No- no terralit, only substrate Gold laterite- but I haven't heard of it
buffering water up.
>
> 30 ppm is not much. Discus are bred commercially at 50 ppm. Are you
> perhaps talking about 30 degrees hardness?
Sorry- I forgot to add a zero: Utah tap water comes out at 300ppm+
I just dilute it with RO water to about 60-70ppm
>
> From: "Dave Gomberg" <gomberg at wcf_com>
> Date: Thu, 16 May 96 08:51:16 -0800
> Subject: Re: Aquatic Plants Digest V2 #75
>
> Matt, what makes you think it's not still the gravel? What tests
> did you perform on the new gravel? Best test is gravel+water to
> just cover+muriatic acid (be VERY CAREFUL, muriatic acid dissolves
> concrete!). Bubbling indicates shells, no bubbling at all is OK.
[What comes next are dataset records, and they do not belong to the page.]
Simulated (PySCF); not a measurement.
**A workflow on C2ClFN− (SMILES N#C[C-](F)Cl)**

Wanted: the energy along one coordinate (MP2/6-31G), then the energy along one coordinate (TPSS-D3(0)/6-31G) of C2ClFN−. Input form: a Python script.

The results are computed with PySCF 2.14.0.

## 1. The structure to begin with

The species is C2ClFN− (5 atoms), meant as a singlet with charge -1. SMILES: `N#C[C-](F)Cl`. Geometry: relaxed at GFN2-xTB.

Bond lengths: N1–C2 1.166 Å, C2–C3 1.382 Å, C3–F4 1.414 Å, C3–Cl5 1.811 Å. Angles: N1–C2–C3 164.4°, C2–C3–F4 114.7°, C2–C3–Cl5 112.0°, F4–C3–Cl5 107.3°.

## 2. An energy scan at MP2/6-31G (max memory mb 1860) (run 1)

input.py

> If you have bubbling you can dissolve out the shells with acid (good
> use for more of the bottle). I need about a cup of acid to treat 3
> gallons of gravel. It takes about a day (with hourly stirs) to get
> all the shell. Then wash a lot. Dave
>
> Dave Gomberg, Experimenta San Francisco CA USA gomberg at wcf_com
Well the only test I did was to place about a cup full of gravel in
sraight RO water which started out at a pH of 6.0 or less(the bottem
end of my test kit) and a hardness of zero. After a week the pH
stabilized at 6.8 and the hardness remained at zero ppm. (** I and
my discus would love to have the water buffered at 6.8**)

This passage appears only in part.